Re: Greek curled beta in Unicode code chart

From: Peter Kirk (
Date: Sun Jul 03 2005 - 13:02:20 CDT

  • Next message: "Re: Arabic encoding model"

    On 03/07/2005 13:06, David Perry wrote:

    > ...
    >More important, these characters should be used with great caution, if at
    >all. Consider the fact that if a user searches a document for the word
    >"biblion" and types a standard beta at both positions, he won't find the
    >word if it is encoded using the "curly" beta in the middle. ...

    But he or she would find the word correctly if the search is based on
    the Unicode Collation Algorithm - and if the two betas are collated as
    the same at the top level, as they certainly should be (but I haven't
    checked this). So the issue with using a different character is not as
    serious as you suggest.

    The issue is of course very similar to that of final form sigma, which
    is already clearly encoded as a separate character (although it could
    have been encoded as a positional variant), and is in fact sometimes
    used in the middle of a word e.g. at the end of a prefix (I have
    certainly seen this usage in 19th century works). The correct approach
    here is for searches to treat the two forms of sigma as equivalent,
    rather than expect the user to choose the correct form in the search
    box. And the same should happen for the two forms of beta, and of some
    other letters.


    >The best way to get alternate letter shapes is to use advanced font
    >technologies such as AAT or OpenType that allow the display of alternate
    >glyphs without modifying the underlying Unicode values.
    >I know that support for these technologies is still limited, but it is
    >improving and will probably be more widespread with the next release of
    >Windows, which will support OT features at the system level. ...

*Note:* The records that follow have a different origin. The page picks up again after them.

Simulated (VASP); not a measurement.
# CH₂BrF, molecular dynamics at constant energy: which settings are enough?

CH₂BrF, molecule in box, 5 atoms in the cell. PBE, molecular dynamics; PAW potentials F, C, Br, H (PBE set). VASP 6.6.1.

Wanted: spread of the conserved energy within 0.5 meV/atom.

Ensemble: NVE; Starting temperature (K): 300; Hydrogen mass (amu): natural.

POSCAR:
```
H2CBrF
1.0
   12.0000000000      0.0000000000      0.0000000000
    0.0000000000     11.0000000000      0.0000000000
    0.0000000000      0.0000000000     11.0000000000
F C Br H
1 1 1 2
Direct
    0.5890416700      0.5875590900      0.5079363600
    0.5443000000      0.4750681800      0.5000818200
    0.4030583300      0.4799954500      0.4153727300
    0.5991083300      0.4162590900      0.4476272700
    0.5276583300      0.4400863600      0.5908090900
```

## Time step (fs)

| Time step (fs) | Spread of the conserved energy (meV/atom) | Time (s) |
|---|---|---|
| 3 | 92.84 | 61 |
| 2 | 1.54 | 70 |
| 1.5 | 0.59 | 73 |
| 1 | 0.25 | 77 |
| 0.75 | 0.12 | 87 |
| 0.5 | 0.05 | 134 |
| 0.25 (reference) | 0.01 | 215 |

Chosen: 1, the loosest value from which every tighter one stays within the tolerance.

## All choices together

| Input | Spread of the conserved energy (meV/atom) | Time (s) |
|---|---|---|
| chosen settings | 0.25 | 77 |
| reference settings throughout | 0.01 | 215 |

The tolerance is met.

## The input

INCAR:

    An alternative which could be considered is to encode the special
    variant form as a variation sequence. Such sequences are already
    supported by OpenType fonts in an application-independent way. And the
    searching problem disappears if the variation selector is ignored as it
    should be in all searches. But I doubt if the UTC would accept a
    variation sequence for something which is already encoded as a character.

    Peter Kirk (personal) (work)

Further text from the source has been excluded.